A Python wrapper around the Heritrix API.
Uses Heritrix API 3.x as described here: https://webarchive.jira.com/wiki/display/Heritrix/Heritrix+3.x+API+Guide
The easiest way is to install using pip:
pip install hapy-heritrix
If you don't want to use pip something like the following should work:
wget https://github.com/WilliamMayor/hapy/archive/master.zip
unzip master.zip
cd hapy-master
python setup.py install
The function calls mirror those of the API, here's an example of how to create a job:
import hapy
try:
h = hapy.Hapy('https://localhost:8443')
h.create_job('example')
except hapy.HapyException as he:
print 'something went wrong:', he.message
Here's the entire API:
h.create_job(name)
h.add_job_directory(path)
h.build_job(name)
h.launch_job(name)
h.rescan_job_directory()
h.pause_job(name)
h.unpause_job(name)
h.terminate_job(name)
h.teardown_job(name)
h.copy_job(src_name, dest_name, as_profile)
h.checkpoint_job(name)
h.execute_script(name, engine, script)
h.submit_configuration(name, cxml)
There are some extra functions that wrap the undocumented API:
h.get_info()
h.get_job_info(name)
h.get_job_configuration(name)
h.delete_job(name) (careful with this one, it's not fully tested)

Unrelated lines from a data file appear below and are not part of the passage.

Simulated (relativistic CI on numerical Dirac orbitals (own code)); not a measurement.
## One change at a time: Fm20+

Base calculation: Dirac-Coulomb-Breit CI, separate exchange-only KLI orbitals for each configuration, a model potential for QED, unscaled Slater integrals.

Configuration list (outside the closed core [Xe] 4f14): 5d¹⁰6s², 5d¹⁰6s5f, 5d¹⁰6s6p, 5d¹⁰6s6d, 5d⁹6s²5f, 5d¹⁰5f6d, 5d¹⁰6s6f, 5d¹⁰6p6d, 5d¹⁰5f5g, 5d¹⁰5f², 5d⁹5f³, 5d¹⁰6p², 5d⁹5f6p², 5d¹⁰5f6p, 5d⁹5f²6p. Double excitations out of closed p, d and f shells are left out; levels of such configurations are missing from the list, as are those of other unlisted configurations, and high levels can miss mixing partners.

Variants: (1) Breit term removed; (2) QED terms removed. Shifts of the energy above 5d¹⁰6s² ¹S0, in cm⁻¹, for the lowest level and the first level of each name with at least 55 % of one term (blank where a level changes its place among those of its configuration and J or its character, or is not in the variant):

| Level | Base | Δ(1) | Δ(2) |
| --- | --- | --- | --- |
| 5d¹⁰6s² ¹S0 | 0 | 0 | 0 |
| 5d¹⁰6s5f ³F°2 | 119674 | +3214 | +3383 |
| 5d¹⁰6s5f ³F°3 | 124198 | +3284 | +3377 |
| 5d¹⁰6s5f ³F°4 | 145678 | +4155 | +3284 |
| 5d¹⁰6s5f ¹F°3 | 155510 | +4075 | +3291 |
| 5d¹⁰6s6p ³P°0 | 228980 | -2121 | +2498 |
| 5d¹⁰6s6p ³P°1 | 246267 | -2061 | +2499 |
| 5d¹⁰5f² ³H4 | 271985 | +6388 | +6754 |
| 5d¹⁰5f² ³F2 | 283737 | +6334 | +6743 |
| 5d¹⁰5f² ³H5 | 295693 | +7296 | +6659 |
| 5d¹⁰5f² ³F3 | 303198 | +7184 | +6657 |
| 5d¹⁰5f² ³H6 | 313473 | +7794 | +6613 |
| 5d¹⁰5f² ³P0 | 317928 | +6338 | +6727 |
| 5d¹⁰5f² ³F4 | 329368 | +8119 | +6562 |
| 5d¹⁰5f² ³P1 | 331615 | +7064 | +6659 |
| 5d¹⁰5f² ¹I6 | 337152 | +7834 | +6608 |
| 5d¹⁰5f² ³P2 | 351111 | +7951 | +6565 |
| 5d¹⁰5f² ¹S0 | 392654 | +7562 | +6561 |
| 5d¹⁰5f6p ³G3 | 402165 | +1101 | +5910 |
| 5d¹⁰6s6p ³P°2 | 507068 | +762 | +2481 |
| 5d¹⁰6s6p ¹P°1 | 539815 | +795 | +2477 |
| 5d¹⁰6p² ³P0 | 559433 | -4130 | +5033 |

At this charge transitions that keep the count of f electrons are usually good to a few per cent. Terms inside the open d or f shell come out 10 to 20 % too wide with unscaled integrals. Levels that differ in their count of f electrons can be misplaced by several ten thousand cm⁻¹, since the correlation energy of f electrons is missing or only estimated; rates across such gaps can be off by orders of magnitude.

The functions get_info and get_job_info return a python dict that contains the XML returned by Heritrix. get_job_configuration returns a string containing the CXML configuration.
For example, here's how to get the launch count of a job named 'test':
import hapy
try:
h = hapy.Hapy('https://localhost:8443', username='admin', password='admin')
info = h.get_job_info('test')
launch_count = int(info['job']['launchCount'])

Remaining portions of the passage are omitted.